U.S. chief executives including JPMorgan Chase & Co.’s Jamie Dimon criticized President Donald Trump’s trade wars Wednesday after releasing a Business Roundtable survey showing their confidence in the economy continues to erode.

The lobbying group for large companies said its CEO Economic Outlook cooled in the second quarter for a fifth straight time and fell to the lowest level since Trump took office—though it still remains elevated.

The direct effect of further trade tariffs will be negative, hurt business confidence, and increase the risk of a downturn, Dimon said at an event hosted by the group in Washington. The Roundtable is not in favor of tariffs, though there are real issues with China, said Dimon, who’s chairman of the group.

His comments were echoed by Cummins Inc. CEO Tom Linebarger, who said the burden of tariffs now exceeds the benefits of Trump’s tax cuts for the the Indiana-based maker of diesel engines and equipment. And removing tariffs, he said, could help the U.S. economy avoid a slowdown.

“It’s a large number, and we’re the ones now paying China import tariffs,” Linebarger said. “If those tariffs are removed it’s another tax cut essentially, back down to where we were with the tax reform act.”

Dimon said that if the administration increased tariffs on a further $300 billion in imports from China as Trump has threatened, the impact would go beyond the relatively small direct cost for the world’s largest economy and affect business sentiment and investment.

‘Bad Outcome’

“It adds to the risk of pushing us into a downturn,” Dimon said. “It just raises the risk of a bad outcome. That is all it does.”

International Business Machines Corp. CEO Ginni Rometty said at the event that uncertainty is now the biggest risk to the economy.

The Economic Outlook index fell 5.7 points to 89.5, the lowest since the fourth quarter of 2016, but the results remain above the gauge’s historical average of 82.6 and well above the 50-point threshold signaling expansion.

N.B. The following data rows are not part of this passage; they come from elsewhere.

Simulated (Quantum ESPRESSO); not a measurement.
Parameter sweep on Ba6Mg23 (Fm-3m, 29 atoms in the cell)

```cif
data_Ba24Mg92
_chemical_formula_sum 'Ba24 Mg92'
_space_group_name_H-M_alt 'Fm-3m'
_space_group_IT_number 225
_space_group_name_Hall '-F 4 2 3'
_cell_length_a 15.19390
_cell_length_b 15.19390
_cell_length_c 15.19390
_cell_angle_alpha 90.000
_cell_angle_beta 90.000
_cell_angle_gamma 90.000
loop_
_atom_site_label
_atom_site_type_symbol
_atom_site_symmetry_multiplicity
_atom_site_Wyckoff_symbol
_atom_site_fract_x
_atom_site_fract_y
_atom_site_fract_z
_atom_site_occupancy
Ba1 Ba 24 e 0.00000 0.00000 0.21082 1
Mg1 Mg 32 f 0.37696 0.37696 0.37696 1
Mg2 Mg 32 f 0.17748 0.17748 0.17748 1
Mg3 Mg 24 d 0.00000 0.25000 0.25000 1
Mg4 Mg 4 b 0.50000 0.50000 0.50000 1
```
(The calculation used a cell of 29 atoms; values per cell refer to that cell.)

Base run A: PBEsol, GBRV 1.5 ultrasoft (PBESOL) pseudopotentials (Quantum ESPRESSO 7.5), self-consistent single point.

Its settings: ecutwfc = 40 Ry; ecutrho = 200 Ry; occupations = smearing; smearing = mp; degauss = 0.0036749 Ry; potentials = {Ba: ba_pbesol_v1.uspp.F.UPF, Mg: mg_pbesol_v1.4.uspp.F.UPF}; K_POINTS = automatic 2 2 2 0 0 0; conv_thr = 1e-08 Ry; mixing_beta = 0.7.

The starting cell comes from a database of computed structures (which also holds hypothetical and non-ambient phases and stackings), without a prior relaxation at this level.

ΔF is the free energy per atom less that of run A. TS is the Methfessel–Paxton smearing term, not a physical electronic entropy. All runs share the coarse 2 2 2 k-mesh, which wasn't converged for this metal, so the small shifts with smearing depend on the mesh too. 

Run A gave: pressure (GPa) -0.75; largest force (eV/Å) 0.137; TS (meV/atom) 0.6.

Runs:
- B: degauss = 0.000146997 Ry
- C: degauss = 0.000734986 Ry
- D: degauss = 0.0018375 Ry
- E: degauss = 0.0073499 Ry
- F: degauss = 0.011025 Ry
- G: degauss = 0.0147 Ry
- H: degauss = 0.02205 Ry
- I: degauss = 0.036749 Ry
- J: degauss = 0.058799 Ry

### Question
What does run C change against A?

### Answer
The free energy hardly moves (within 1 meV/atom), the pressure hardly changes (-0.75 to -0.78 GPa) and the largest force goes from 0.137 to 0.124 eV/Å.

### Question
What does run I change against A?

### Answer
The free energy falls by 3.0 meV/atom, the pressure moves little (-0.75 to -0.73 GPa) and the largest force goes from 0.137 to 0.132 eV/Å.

The data are based on a survey of 127 CEOs conducted from May 16 to June 3. During that period, tensions between the U.S. and two of its largest trading partners—China and Mexico—intensified.

“CEO plans for hiring and capital investment remain healthy, but uncertainty about U.S. trade policy, softening global growth conditions and inaction on other pressing public policy issues are a concern,” Dimon said in a statement with the report.